Myrtle Blackwood said...

"[There are] two dozen aspects of Americanism, which I repeat here: narcissism, greed, hyper-individualism, consumerism, capitalism, corporatism, faux democracy, media whoredom, asphyxiation of the Left, Christian fundamentalism, Mammon worship, moral retardation, militarism, imperialism, celebrity worship, wars on drugs and terrorism, prison industrial complex, mean-spiritedness, self-absorption, American exceptionalism, bullying, anti-intellectualism and the abandonment of many uninsured and homeless in the wealthiest nation on earth. . ."

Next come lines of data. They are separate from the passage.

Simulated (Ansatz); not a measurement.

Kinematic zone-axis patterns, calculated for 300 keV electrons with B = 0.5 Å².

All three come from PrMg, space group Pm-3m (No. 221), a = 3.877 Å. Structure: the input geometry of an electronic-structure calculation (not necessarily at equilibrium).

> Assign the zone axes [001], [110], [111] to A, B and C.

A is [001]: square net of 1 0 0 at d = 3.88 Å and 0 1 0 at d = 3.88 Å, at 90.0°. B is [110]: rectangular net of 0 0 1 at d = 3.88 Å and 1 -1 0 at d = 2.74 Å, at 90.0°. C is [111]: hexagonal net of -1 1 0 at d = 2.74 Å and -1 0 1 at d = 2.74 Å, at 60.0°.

In Australia we have: narcissism, greed, consumerism, capitalism, corporatism, faux democracy, media whoredom, asphyxiation of the Left, moral retardation, militarism, imperialism, celebrity worship, terrorism, prison industrial complex, mean-spiritedness, self-absorption, bullying, anti-intellectualism and the abandonment of the homeless.

what appears to be particularly American are:

hyper-individualism, Christian fundamentalism, Mammon worship, wars on drugs, American exceptionalism and the abandonment of the uninsured.

Myrtle Blackwood said...

Sorry, ...we don't yet have a prison industrial process. But it is a solid part of our history.